Passed by Congress in 1965, the Older Americans Act requires that states submit a State Plan on Aging. The plan addresses a range of issues but it does not require specific actions to be taken, that’s up to each state to define. Elder Care is a branch of the U.S. Department of Health and Human Services, Administration for Community Living. Besides offering some information resources, Elder Care has a database with links to agencies focused on aging.
Most of what Elder Care represents are large agencies – useful, but missing a lot of smaller locally based groups (They state: “To ensure the integrity of the Eldercare Locator database, Agencies on Aging does NOT accept unsolicited entries from organizations.”).
AARP (previously and appropriately called, American Association of Retired Persons) is a large nonprofit offering an array of services and contacts to individuals on a wide range of issues. It is mainly focused on ages 50 and older, but has added some services for those 18 to 50 years.
There are many agencies and organizations dedicated to providing assistance to individuals who have a range of physical and psychological issues. However there are still two main problems: locating the exact resource that is needed, and finding ongoing assistance for day-to-day living issues. Larger services, like Elder Care and AARP, can lead individuals to services, but this can require patching together different resources in the hopes of getting exactly what you need.
Wouldn’t it be great if there was a group based in your community that could provide personalized assistance for a range of issues?

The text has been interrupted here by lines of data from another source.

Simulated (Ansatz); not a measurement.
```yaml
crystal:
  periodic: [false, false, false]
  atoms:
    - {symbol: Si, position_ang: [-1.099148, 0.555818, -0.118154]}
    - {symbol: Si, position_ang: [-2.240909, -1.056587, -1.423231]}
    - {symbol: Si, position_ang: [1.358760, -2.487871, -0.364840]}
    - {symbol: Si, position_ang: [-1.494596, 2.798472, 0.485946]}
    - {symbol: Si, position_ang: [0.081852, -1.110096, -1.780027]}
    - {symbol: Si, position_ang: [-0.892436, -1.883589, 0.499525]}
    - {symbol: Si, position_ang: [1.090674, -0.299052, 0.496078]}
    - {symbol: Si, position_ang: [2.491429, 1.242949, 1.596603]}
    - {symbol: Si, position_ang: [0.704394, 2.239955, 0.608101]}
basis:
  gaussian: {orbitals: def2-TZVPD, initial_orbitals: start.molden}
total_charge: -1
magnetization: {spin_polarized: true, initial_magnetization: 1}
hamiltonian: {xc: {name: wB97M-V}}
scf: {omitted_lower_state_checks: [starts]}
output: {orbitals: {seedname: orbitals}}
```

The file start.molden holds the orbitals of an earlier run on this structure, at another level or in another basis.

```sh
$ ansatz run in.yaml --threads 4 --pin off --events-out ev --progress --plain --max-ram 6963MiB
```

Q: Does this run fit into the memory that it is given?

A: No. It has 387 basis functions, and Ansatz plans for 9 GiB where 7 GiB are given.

Village-to-Village Network (VtVN) helps communities create their own locally based assistance programs. In their words: “VtVN Villages are community-based, nonprofit, grassroots organizations formed through a cadre of caring neighbors who want to change the paradigm of aging.” VtVN supplies information, connections to existing VtVN Villages, and encouragement to interested citizens, helping them create their own neighborhood assistance organization. Each VtVN associated organization is unique and independent, offering their own range of assistance for issues of their choosing.
Networking that depends on personal contact on a local level is one way citizens can take control of their lives and help others in the process. Having on hand local help is like having a group of capable friends willing to step in when needed. Every village, town, and city, should have an organization like this.